San Francisco Giants first baseman Matt Williams was on pace to hit 61 home runs. San Diego Padres outfielder Tony Gwynn was flirting with a .400 batting average. Chicago White Sox first baseman Frank Thomas had an outside shot at baseball's first Triple Crown since 1968.
That's where baseball was a year ago today -- on its way to one of the most exciting offensive seasons in history. But a year ago tomorrow, the Major League Baseball Players Association went on strike and the sport headed into an economic and political storm that still has not abated.
It was Aug. 12, 1994, a date that will live in infamy for baseball fans, who did not know at the time that the strike would wipe out the rest of the season and force the cancellation of the World Series for the first time since 1904. Regular-season play did not resume until late last April, after 18 games had been shaved off the 1995 schedule and -- with them -- any chance for the kind of statistical suspense that had promised to make 1994 so special.
"It's been quite a year . . . a very difficult year," said acting commissioner Bud Selig. "I hope that all the parties have learned something."
What has been learned? The players and owners both found out that the patience of the fans was not unlimited. Attendance was off substantially during the early months of the '95 season, as much as 26 percent across the board. Television ratings for the All-Star Game were down as well, apparently proving that even the sport's most popular players were not immune to simmering fan discontent.

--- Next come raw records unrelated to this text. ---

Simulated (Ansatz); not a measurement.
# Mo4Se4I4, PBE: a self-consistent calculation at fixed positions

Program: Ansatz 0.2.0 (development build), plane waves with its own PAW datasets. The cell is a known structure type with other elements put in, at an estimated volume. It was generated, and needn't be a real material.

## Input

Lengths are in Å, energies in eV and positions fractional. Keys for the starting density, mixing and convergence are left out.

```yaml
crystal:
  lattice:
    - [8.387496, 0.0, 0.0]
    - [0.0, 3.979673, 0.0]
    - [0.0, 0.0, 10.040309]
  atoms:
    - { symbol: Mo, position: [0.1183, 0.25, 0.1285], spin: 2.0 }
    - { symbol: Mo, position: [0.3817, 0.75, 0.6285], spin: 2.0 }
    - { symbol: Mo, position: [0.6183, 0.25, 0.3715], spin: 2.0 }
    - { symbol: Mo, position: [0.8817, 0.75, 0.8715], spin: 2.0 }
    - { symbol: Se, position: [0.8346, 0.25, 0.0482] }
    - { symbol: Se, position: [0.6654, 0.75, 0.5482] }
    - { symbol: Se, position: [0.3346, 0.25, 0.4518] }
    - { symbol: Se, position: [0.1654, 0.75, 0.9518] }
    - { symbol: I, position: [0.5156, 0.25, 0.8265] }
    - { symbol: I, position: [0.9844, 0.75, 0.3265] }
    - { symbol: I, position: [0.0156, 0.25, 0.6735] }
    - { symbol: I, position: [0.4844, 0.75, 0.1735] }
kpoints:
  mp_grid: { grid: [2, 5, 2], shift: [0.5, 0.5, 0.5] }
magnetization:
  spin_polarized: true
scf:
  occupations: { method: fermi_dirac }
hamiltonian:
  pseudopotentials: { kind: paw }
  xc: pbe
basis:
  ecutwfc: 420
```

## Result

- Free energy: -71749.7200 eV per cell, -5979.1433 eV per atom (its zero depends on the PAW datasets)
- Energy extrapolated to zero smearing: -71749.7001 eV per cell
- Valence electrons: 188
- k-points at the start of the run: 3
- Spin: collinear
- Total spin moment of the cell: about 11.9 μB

Everybody lost. The owners ran afoul of the National Labor Relations Board and were forced to withdraw an implemented settlement that would have imposed a salary cap. The players ended up taking a pay cut anyway, because the financial damage caused by the strike forced many teams to reduce payroll. The average salary dropped about 9 percent, even before it was prorated to account for the shorter schedule.
"Painful? Yes," Selig said. "Traumatic? It has been terribly difficult. But from a different perspective, it will not have been in .. vain if people learn from it. If we forge a new relationship for the next generation, it will have been worthwhile."
That remains a very big if. Twelve months after the players walked out, there still has not been substantial progress toward a new collective bargaining agreement. Negotiations have resumed behind the scenes -- and sources claim that there have been some positive developments -- but there remains the possibility that the 1996 season could be threatened if negotiations remain stalemated into the winter.
Once again, baseball's anti-trust exemption has come under review in Congress, but there is little reason to think that the owners suddenly will give in to political pressure and abandon their desire for cost control. It seems more likely that they will resume full-scale negotiations soon and make another attempt at unilateral implementation if a settlement is not reached by the end of the year.
The rest of the '95 season apparently is safe, but only because anything else would be MAD (Mutually Assured Destruction). The game is beginning to pique the interest of the fans again, even though three of the six division races are all but over and only one of the others is close enough to create any suspense.
Attendance remains down sharply, but the percentage of the decrease has dropped from a high of 26.1 percent in late May and early June to 18.8 percent as of yesterday. Still nothing to brag about, but the significant improvement of attendance figures in August could signal a softening of fan resentment or it could reflect interest in baseball's expanded playoff format.
This is the first year that the wild-card races are meaningful. The new format was in force in 1994, but interest in the final playoff berth never got a chance to develop. This year, the possibility of a wild-card berth could heighten fan interest in several teams that would already be out of contention under the old format.
The Milwaukee Brewers, for instance, are only 1 1/2 games out of a possible wild-card berth, even though they are 17 games behind the runaway Cleveland Indians in the AL Central. The Philadelphia Phillies have slumped so badly (11-30) that they have little chance of catching the pitching-rich Atlanta Braves, but a good week would put them right in contention for the NL's extra berth.
The Orioles also have to be thankful that they don't necessarily have to make up a daunting divisional deficit to get into the postseason, but they already were one of the attendance strongholds of the American League.
Both the owners and the players have made attempts to reconnect with the fans, the owners by experimenting with new rules to pick up the pace of games and the union by encouraging players to make an extra effort to reach out to the public, but it will take more than that to put Major League Baseball back together again.
"I think things have improved," Selig said, "but understand, we're not deluding ourselves. We have an enormous amount of work to do. It is in both parties' best interest to come to an agreement."
A look at how this year's average attendance per game compares to the average in 1994. Attendance averages are through Wednesday.
League .. .. .. .. .. .. 1995 Avg. .. .. .. .. 1994 Avg. ... ... ... Diff.
American .. .. ... .. .. 25,001 .. ... ... ... 29,956 ... .. ... ... -4,955
National .. .. ... .. .. 25,421 .. ... ... ... 32,122 ... ... ... .. -6,701
Majors ... ... ... .. .. 25,211 .. ... ... ... 31,040 ... ... ... .. -5,829
AL largest drop: Texas (-11,263)
AL largest gain: Boston (+387)
NL largest drop: Atlanta (-11,755)
NL smallest drop: S.D. (-2,512)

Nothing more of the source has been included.